Transitioning to a low-carbon energy system is one of the defining challenges of the 21st century. Delivering this transformation will require unprecedented investment in energy research, development and demonstration (RD&D) to develop new technologies, scale existing solutions and support the economic and societal changes associated with the transition.
This report examines Australia’s public investment in energy RD&D and compares it with that of key international economies. Drawing on data from the International Energy Agency (IEA) and updated Australian Government information, the analysis highlights how Australia’s reported government investment in energy research has declined relative to comparable nations.
This report aims to improve understanding of Australia’s investment in energy research, development and demonstration by examining publicly available data and comparing national spending patterns with those of key international economies.
Specifically, the report seeks to:
- Analyse trends in Australia’s public energy RD&D expenditure over time.
- Compare Australia’s investment levels with those of similar IEA member economies including Canada, Germany, Korea, Norway, the United Kingdom and the United States.
- Examine how funding is distributed across different energy technology categories.
- Identify limitations in existing international reporting frameworks that may affect how Australian investment is represented.
- Highlight opportunities to improve transparency and understanding of Australia’s total energy RD&D investment.
By providing this analysis, the report contributes to a clearer evidence base to support national discussions on energy innovation, research priorities and investment needed to deliver Australia’s transition to net zero emissions.
- Australia’s reported government RD&D spend is low relative to other key economies.
- From 2004–2020 Australia’s public energy RD&D expenditure on energy has decreased both in absolute terms, as well as relative to comparable countries.
- The scope of the IEA’s methodology does not reflect investments and measures used in Australia, specifically indirect supports such as R&D Tax Incentives (RDTI).
- Gaining a better understanding of Australia’s energy RD&D spend, including RDTI expenditure, could provide important insights into our actual overall RD&D spend.
Transitioning to a low-carbon energy system requires sustained investment in research, development and demonstration to develop new technologies, enable innovation and support large-scale deployment.

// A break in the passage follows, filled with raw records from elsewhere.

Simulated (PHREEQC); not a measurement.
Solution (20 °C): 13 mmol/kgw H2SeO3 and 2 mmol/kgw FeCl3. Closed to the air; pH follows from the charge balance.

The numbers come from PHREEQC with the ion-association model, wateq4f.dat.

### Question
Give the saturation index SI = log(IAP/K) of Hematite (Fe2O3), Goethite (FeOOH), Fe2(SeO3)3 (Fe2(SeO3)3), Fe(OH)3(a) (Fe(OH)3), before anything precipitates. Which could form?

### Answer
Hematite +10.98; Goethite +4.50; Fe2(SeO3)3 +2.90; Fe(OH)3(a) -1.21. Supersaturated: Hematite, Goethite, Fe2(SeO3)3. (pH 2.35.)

Analysis of international data shows that Australia’s reported government investment in energy RD&D is relatively low compared with other advanced economies. Between 2004 and 2020, Australia’s public investment in energy research declined both in absolute terms and relative to comparable countries.

Key findings include:
- Analyse trends in Australia’s public energy RD&D expenditure over time.
- Compare Australia’s investment levels with those of similar IEA member economies including Canada, Germany, Korea, Norway, the United Kingdom and the United States.
- Examine how funding is distributed across different energy technology categories.
- Identify limitations in existing international reporting frameworks that may affect how Australian investment is represented.
- Highlight opportunities to improve transparency and understanding of Australia’s total energy RD&D investment.
Despite methodological limitations in available data, the evidence indicates that Australia’s energy RD&D investment remains comparatively low. If Australia is to achieve its net-zero ambitions through a technology-focused pathway, significantly greater investment in energy research and innovation will likely be required.